Thursday, June 20, 2013

Day 17: Nauvoo (by Eliza)

After New York City, DC, and big highways, Nauvoo was quite a change. Once we got off of the  highway,(there was detour) we went on a small one-lane road, which then turned into a rough dirt road through lots of farmland for a while. It was the kind of place where you would think that you were lost. Then (finally) we got onto a paved road that led to Nauvoo.

We were greeted by a band drawn by horses as we got into the town.

When you first get to Nauvoo there is a cute little main street with little shops, and stores. Then, BOOM!  You see the Nauvoo temple. We decided to go to the beautiful Nauvoo temple after the rest of the cool stuff at Nauvoo, because everything at Nauvoo closes at 6:00, except the Nauvoo temple.

All of the stops at Nauvoo had missionaries to teach us about each place. The missionaries were really fun, 
and I learned a lot from them.

Here we are in the center of the restored Nauvoo historic town:

First we went to the boot shop. It was pretty cool. They showed you how they used to make boots, and shoes. They used to not have a right shoe and a left shoe, both of the shoes were the same width and length. This way, by alternating the shoes that you wear, they don't wear out as easily.

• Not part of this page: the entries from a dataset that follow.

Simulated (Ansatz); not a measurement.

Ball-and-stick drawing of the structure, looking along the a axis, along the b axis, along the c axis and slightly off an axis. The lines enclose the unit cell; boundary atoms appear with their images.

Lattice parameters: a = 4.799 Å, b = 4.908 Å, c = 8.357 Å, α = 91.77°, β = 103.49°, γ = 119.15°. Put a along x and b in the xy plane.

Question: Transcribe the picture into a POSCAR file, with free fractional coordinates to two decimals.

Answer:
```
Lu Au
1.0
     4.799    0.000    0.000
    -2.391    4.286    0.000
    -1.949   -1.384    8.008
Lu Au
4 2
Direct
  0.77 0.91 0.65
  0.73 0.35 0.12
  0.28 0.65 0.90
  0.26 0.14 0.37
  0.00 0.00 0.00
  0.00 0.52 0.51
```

Next, we went to the blacksmith shop. We all got prairie diamonds. A prairie diamond is a ring made out of a bent nail. The top of the nail is shaped like a diamond, so it looks like a diamond ring. He also showed us how a wagon wheel is like a family. The center is the parents, the spokes are like the kids, and outside part called the tyre is like the traditions and the love and memories that hold the family together .The last step to a wagon wheel is to seal it with special oil, so the wood does not. crack.  In our church, we get sealed in temples, so that we can live together, and so that our families will not crack.

We also went to the Brigham Young home. In this house, Brigham Young planned how the Mormons would leave to Utah because of the persecution. It's so sad that they kept getting kicked out of all the nice homes they built and the good towns they set up.

Here we are at the old Seventies Building where they trained to be missionaries before going out all over the world to teach people.

We also went to a old fashioned schoolhouse. At Nauvoo, even the grown ups had to go to school because they needed to learn English too, because they had come from many countries to Nauvoo. The kids also had to write on slates. they were just like chalkboards, but heavier!

Another one of my favorite activities was going to the bakery. They used to have to cook their food in brick ovens. They did not have exact temperatures, like preheat at 300 degrees for 30 minutes. You would just guess, by feeling around, how hot or cold it was, and then guess the number of minutes that you would need to cook it for. I think that that would be pretty hard. Anyway, after that, he lady gave us free gingerbread cookies.Yum!

We also went to the family living center. At the family living center, there are 7 stations where you can learn about things, like rope making, or how the pioneers made rugs out of old clothes, but it was going to close in 10 minutes, so we could only pick one thing  to do. The boys made ropes, and my mom and I (and Ashton) learned about how they make bread in a brick oven. Then we got a piece of bread. It was good.

We also made hats, and got to be in a parade before the showing of Sunset on the Mississippi.
The parade:

Sunset on the Mississippi was a great play. It was really, really funny. My favorite part was when 3 missionaries did a funny song about how many bugs there were in Nauvoo: “Grab a can of Off, and spray with me.” There were lots and lots of funny dances, and songs.

After that there was an a cappella concert, but we could not stay for that, because we wanted to go to see the temple. The temple was so beautiful. Especially because there was a beautiful sunset.

Here's us with a view of the Mississippi plus a statue of Joseph Smith and his brother Hyrum as they said goodbye to their families and the beautiful city of Nauvoo that they worked so hard to build and set off to go to trial for charges that weren't fair. They both ended up being killed by a mob at the jail. So sad.

You could really feel the spirit at the temple.  I thought that the temple was so cool. I liked how they rebuilt the temple to be just like it was before.

On our way to the hotel, we went to Joseph Smith's homes. He first had a log home, and then a nice home called the Mansion House. His family only lived in 3 rooms of the Mansion House, and the rest of it was a hotel. We also got to see the brick store where people could buy stuff and Joseph could earn some money. Above the store was where he had all the meetings for the church.

Overall, Nauvoo, was SO fun. I want to go there again and learn even more.


Eyrealm said...

Eliza, what a fabulous post! You are an amazing writer and observer! Think of how many things you learned, not only at Nauvoo but at every place you've visited. You are now an official nationwide traveler. You probably know about the United States than anyone you know. So proud of you!

Excellent, exciitng and engaging report on a very special place!

Rachelle said...

SO what to go there!! LOVE this post!

Cheryl said...

We are going to Nauvoo next month and your post made us so excited to go there!